From usenet recently, comp.arch newsgroup, a different and slightly more cynical take on Itanium, or Itanic, as it was known:-
In article <firstname.lastname@example.org>,
Quadibloc <email@example.com> wrote:
>Even if the performance problems of the Itanium architecture could be fixed, so
>as to make it something almost rivaling the Mill, Intel right now is rather too
>busy looking over its shoulder at AMD to worry about that.
Fix IA-64? There's nothing to fix.
IA-64 was a wild success that achieved it's top 2 goals before Merced
hit the market:
1) It got HP access to Intel's fabs, making PA-RISC CPUs much more
competitive for 2 years.
2) It got several mid-level managers in HP Servers promoted to outside
IA-64 started in HP Labs as PA-WideWord (called PA-WW). This was basically
the final IA-64, with the added fun benefit of fixed data cache latency
with no interlocks. (Don't laugh).
Once interlocks were added, the result was pretty much IA-64: rotating
registers, the register stack, speculation with Not-A-Thing bits, predication,
fixed bundles, etc. All the details weren't finalized, yet.
And PA-WW wasn't going anywhere inside HP.

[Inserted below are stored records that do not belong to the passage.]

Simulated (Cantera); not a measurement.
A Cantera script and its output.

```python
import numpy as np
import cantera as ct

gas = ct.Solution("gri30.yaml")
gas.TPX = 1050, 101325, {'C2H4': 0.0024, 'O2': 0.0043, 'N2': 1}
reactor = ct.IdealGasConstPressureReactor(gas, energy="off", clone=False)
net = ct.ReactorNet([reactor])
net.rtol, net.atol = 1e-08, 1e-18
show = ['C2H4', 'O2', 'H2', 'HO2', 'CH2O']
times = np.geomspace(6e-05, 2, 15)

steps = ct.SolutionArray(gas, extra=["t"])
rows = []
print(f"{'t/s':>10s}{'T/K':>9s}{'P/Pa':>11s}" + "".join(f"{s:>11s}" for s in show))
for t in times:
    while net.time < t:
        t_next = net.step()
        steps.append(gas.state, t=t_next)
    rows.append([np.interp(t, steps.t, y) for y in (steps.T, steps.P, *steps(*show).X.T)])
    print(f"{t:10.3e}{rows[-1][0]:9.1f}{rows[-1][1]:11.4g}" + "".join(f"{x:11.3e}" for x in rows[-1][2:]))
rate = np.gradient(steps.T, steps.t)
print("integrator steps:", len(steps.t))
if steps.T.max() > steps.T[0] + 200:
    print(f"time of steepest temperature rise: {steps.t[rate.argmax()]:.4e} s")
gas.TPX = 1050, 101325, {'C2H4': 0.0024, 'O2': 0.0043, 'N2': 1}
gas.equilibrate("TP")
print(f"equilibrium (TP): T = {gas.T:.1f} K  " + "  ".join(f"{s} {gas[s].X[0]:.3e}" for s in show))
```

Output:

So, midlevel managers at HP knew about PA-WW, and with evil genius
they sold this to Intel as IA64: a solution to Intel's 64-bit problem, and
as a solution for HP to have access to Intel's fab's to make PA-RISC
CPUs run faster. HP had success moving to new architectures with emulation support, so they knew they could move PA-RISC and x86 to IA-64, with a penalty of course, but it would work. And they had the detailed HP Labs data showing how fast PA-WW was going to be.
Once Intel bit, IA-64 became a train that could not be stopped inside HP.
And Intel's internal politics worked similarly: this was a way for a
down-and-out design group in Intel to show up the x86 guys.
Technically, inside HP, IA-64 was viewed as just the next thing to do:
Not much better, but not worse. And it had the "potential" to be much better.
And some folks liked the idea of working on something other people would
use (HP servers made good money, but were not popular in universities).
So there was no strong pushback. And there definitely were interesting
technical challenges that sucked folks in: VLIW, speculation, etc.
And IA-64 had the mantra "the compiler can handle this", which lots of
people suspected was not true, but which is hard to prove. IA-64 is the
proof the world needed that in-order was dead (performancewise).
And, within 3 years (and before Merced shipped), all the mid-level HP managers
involved had been promoted to positions outside HP. It's a skill to
get out before your chickens come home to roost. And PA-RISC CPUs
hit new MHz targets, doubling in speed in 2 years, on Intel fabs.
So IA-64 was clearly successful.
Oh, you mean as a computer to actually buy? Oh, that's different.
And PA-RISC CPUs got even faster on an IBM SOI fab, doubling in speed in
another 2 years, making access to the Intel fabs unnecessary.
IA-64 was foisted onto the world so some managers could be
big-wigs for a while and get promotions.